However much the central bankers insist that interest rates are going to remain on the floor forever, investors increasingly get the idea that the clock is ticking for ultra-loose monetary policy. The juxtaposition confuses them. On Tuesday, bonds and equities both moved lower, while firmer commodity prices did nothing for the commodity currencies.
After two days in the lead the Norwegian krone suffered a 0.7% correction that sent it to the back of the field. The US dollar, meanwhile, pushed to the front with an average gain of 0.4%. Apart from those two extremes, the major currencies huddled within a range of just 0.3%. The GBP, EUR, CHF, JPY, AUD and SEK were unchanged against one another. The USD strengthened by just under half a cent against the pound and the euro.
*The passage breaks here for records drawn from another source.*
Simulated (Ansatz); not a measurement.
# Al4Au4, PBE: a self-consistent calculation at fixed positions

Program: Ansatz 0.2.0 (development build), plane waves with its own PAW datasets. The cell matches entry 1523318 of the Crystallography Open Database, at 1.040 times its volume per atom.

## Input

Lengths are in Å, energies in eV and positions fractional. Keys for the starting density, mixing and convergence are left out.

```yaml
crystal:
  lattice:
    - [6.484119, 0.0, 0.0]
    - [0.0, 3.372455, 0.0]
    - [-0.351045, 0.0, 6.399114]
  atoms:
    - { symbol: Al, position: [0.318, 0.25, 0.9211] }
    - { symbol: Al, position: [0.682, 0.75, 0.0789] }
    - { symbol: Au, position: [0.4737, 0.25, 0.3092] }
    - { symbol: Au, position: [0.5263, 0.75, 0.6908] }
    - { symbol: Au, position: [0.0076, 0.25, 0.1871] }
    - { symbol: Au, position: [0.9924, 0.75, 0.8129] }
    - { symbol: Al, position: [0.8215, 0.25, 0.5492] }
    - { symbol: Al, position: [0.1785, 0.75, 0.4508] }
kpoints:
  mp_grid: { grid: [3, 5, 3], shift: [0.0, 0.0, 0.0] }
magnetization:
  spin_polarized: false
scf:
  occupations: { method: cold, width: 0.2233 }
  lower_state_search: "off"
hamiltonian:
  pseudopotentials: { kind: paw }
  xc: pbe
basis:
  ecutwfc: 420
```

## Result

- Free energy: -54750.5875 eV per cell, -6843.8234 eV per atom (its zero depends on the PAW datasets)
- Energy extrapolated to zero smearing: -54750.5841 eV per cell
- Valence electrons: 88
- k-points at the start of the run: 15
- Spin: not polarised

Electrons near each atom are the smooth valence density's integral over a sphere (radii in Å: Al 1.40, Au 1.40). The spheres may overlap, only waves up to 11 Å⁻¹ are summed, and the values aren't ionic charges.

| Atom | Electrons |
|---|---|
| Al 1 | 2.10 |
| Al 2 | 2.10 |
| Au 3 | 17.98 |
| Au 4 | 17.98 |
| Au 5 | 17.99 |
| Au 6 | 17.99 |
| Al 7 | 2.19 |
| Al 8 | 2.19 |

A spike by sterling in mid-afternoon was attributed to technical factors. It confirmed a potentially important support/resistance level for GBP/USD at $1.3865. The equivalent level for GBP/EUR could be €1.1440, though it is less well-defined.
The New York Fed’s Empire State Manufacturing Survey identified, among other things, higher input and selling prices. It was not the day’s only positive economic indicator, business activity “grew modestly in New York State”, taking the headline general business conditions measure nine points higher to 12.1, its best level in several months. “Firms remained optimistic that conditions would improve over the next six months, and capital spending plans expanded noticeably.”
There was a similar improvement in sentiment among German and Eurozone institutional investors. ZEW’s survey reported economic sentiment in Germany rising by more than nine points to 71. In the Eurozone, it went up by the same amount to 69.6. Although neither was a record high, they were not a mile adrift, and both were well ahead of forecast. The theoretically-important Eurozone data for gross domestic product and employment were close to forecast, and therefore had minimal impact. GDP fell by an estimated 6.8% in 2020 as a whole.
Today began with the UK indices for consumer and producer prices. The consumer price index went up by 0.7% in the year to January. South African inflation came in at an almost-unchanged 3.2%.
At the consumer level, the UK inflation data were very close to forecast. Headline inflation at 0.7% was only incrementally higher on the month. The 1.3% annual rise in manufacturers’ costs was more than double the expected 0.6%, thanks to more expensive raw materials, while the 0.2% fall in factory gate prices was less than the predicted 0.6% decline.
There are more inflation data this afternoon, from Canada. The most important contributions after lunch will be from the United States, with retail sales, industrial production and the minutes of January’s Federal Open Market Committee meeting. The minutes may shed more light on the Fed’s new policy of managing average inflation, instead of focusing on each individual reading. Tonight Australia reports on employment.